We believe in the long run Cummins is well positioned to benefit from continuing power back-up demand
(generator business) and capex recovery (engines for equipment used in transportation, construction, and
infrastructure activities).
That said, current domestic weakness in industrial capex (especially in relation to mining and construction)
combined with a slowdown in economic growth in developed markets (primarily the US), is having a twofold
negative impact on the company’s medium-term growth, in our view.
This slower growth, along with the large capex requirements for this and next year, is likely to impact the
company’s capital returns substantially, in our view – we forecast 700bp compression in ROE over the next 2
years.
EBIT Margins for the company improved by 530bp over FY08-FY11, driven by capacity expansion and cost
efficiency improvements (lower percentage of imported components).
We reduce our already below consensus EBIT margin forecasts for FY12-FY14 by a further 50bp-
100bp as we factor in a further loss in operating leverage for the company and factor in the impact of a
further increase in the cost of its key raw material, pig iron. We lower our EPS estimates for FY12-FY14 by
15%-22% as a result of the above changes.
The company’s capacity expansion plan if on track (Rs4bn-Rs4.5bn per annum for the next 2-3 years, vs.
Rs1bn planned earlier) indicates its belief in the long-term demand prospects of its products and services.
Valuation
Cummins currently trades at a 12-month forward P/E of 18X, a 10% premium to its 5-year average 12-month
forward P/E of 16.5X. These valuations are unjustified in our view – not pricing in fully the slowing demand
outlook for the company’s products and the reducing capital returns over the next 12-24 months.
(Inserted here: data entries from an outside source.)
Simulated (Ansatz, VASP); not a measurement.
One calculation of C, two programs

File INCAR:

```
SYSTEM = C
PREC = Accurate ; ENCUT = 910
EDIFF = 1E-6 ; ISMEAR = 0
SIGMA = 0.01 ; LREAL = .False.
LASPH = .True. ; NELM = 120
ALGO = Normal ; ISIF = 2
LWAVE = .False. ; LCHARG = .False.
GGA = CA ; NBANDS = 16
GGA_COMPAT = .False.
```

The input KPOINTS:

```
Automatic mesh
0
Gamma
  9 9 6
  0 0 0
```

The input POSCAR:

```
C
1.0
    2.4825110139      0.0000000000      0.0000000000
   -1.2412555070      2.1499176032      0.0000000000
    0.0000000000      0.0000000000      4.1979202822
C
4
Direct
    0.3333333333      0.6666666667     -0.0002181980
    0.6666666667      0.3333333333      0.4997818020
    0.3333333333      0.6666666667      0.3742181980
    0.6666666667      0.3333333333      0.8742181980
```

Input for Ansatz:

We lower our 12-month target price to Rs518 (from Rs757, which implies 15% downside potential) based on
15X P/E on average FY12E and FY13E EPS (down from 18X given slower growth over the next 2 years) – 10%
below its 5-year median 12-month forward P/E, which is justified in our view given the slower growth for the
company over next two years.
Key upside risks
(1) Stronger-than-expected pick-up in domestic industrial and construction growth, and (2) improvement in
US economy increasing demand for its export products.